I have developed a number of ETFs and mutual fund model portfolios that are designed to preserve and grow capital and/or generate cash flow depending on your risk tolerance and income needs.
The benefits of these portfolios include:
- Low fees relative to what most investors experience owning a portfolio of individual stocks or high MER mutual funds.
- Intelligent portfolio design using a combination of ETFs and mutual funds. Selecting tax managed income for non-registered investments.
Most investors would benefit from having a large portion of their portfolio invested in Exchange Traded Funds (ETFs) rather than mutual funds or individual stocks. ETFs have evolved to express a wide variety of investment strategies. Unless there is a compelling reason to own a mutual fund, an ETF is a likely the best choice.
There are some strategies still best expressed through mutual funds rather than ETFs.For non-registered accounts, there are mutual funds which have a tax structure that allow for US dividends to have Canadian tax treatment.

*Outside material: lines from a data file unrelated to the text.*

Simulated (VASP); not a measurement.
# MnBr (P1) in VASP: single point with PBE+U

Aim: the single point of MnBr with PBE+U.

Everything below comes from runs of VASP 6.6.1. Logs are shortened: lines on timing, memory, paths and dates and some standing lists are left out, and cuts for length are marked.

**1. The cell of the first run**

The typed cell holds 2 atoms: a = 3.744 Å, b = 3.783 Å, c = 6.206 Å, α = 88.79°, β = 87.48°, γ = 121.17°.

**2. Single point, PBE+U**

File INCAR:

The fixed income portion of a portfolio is supposed to generate yield and preserve capital. However, almost all of the thousands of thousands of mutual funds and ETFs available to Canadians that invest in fixed income share the following characteristic that many investors do not understand: they will lose value when interest rates rise. The fixed income portion of your portfolio or your balanced fund is supposed to preserve capital and generate yield. In a rising rate interest environment it is more likely they will lose money.
The good news is that there are a handful of mutual funds that hedge interest rates and invest in bonds.